Cognizant agrees to pay H-1B workers $500,000 in back wages
IT services firm, Labor Department settle case involving underpayments to 67 visa holders
April 3, 2009 12:00 PM ETComputerworld - IT services provider Cognizant Technology Solutions Corp. has agreed to pay $509,607 in back wages to 67 H-1B workers after an investigation by the U.S. Department of Labor.
Teaneck, N.J.-based Cognizant is one of the largest H-1B users, having received approval for 467 visas during the federal government's current fiscal year. That put Cognizant, which has more than 60,000 employees worldwide, in seventh place on the list of H-1B recipients for fiscal 2008.
The Labor Department, in a statement released this week, said that the company had violated federal law by failing to pay "proper wages" to H-1B tech workers. Cognizant also "failed to offer all H-1B workers equal benefits or eligibility for equal benefits, and failed to maintain required records," the agency said.
A Cognizant spokesman said that the company isn't commenting on the settlement.
The deal with Cognizant is far from the largest that the Labor Department has reached with an IT services firm over H-1B payments. Two years ago, Mumbai, India-based Patni Computer Systems Ltd. agreed to pay $2.4 million in back wages to 607 visa holders. And in 2005, Bingham Farms, Mich.-based Computech Corp. said it would pay $2.65 million in back wages and fines to settle a complaint that it had underpaid 232 H-1B workers.
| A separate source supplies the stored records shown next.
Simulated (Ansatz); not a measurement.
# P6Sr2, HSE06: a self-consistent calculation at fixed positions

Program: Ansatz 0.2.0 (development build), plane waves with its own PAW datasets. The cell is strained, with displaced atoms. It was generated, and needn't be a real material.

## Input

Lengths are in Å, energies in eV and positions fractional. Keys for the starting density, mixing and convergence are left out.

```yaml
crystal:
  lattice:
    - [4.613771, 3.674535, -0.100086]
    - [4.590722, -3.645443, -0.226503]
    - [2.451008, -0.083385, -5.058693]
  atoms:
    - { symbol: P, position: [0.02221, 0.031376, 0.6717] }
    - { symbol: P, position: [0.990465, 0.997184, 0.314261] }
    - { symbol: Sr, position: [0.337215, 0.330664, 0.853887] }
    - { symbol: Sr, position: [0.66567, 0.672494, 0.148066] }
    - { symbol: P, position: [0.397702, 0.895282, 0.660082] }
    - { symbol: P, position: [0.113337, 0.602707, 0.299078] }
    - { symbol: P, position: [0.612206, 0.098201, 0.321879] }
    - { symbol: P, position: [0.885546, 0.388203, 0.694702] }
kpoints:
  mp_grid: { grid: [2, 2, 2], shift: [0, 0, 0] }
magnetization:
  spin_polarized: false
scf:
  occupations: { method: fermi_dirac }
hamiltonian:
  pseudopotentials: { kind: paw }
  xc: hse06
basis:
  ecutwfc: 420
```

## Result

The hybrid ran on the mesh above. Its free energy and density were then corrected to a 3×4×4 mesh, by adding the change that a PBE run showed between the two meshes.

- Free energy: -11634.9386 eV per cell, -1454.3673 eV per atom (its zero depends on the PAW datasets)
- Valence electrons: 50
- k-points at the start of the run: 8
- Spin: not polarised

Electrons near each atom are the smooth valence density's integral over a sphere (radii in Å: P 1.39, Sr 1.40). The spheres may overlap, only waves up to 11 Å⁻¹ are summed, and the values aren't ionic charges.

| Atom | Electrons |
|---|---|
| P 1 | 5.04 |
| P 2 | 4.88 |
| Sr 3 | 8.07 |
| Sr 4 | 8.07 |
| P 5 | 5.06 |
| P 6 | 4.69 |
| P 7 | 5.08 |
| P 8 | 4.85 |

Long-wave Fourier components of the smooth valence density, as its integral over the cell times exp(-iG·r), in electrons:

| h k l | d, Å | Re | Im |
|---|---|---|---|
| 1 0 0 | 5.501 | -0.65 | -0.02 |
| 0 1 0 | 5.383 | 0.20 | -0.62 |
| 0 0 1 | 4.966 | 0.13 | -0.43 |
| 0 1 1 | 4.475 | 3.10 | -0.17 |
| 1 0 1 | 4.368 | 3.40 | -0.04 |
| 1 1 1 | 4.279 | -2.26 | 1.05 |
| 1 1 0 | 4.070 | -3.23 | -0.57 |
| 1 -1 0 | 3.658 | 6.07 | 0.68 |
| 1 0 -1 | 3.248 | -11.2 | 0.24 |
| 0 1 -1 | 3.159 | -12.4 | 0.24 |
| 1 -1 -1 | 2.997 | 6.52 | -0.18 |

H-1B critics have long contended that employers are using the visa program to undercut the salaries of U.S. workers. For instance, a study released in early 2006 by the Washington-based Center for Immigration Studies claimed that IT workers with H-1B visas were earning $13,000 less on average than their American counterparts were. And two months ago, federal, state and local enforcement officials arrested 11 people in six states as part of a crackdown on alleged violations of H-1B prevailing wage laws.
In addition, unpaid back wages aren't the only issue facing the H-1B program. A study by the U.S. Citizenship and Immigration Services that was released last fall by U.S. Sen. Chuck Grassley (R-Iowa) found evidence of widespread fraud in H-1B applications, including the use of forged documents and fake degrees.
Grassley and Sen. Dick Durbin (D-Ill.) said this week that they plan to reintroduce legislation that would require employers to make a "good faith" effort to hire U.S. citizens over H-1B visa holders, after failing to win approval for a similar bill two years ago. That follows a successful effort by Grassley and Sen. Bernie Sanders (I-Vt.) to include H-1B hiring restrictions on financial services firms that receive federal bailout money in the economic stimulus bill signed into law by President Barack Obama.
But the Obama administration defended the H-1B program in a court filing made last month in response to a lawsuit seeking to overturn an extension of the time that foreigners can work in the U.S. on student visas. The inability of employers to obtain H-1B visas has hurt their ability "to recruit and retain skilled workers and [is creating] a competitive disadvantage for U.S. companies," the filing said.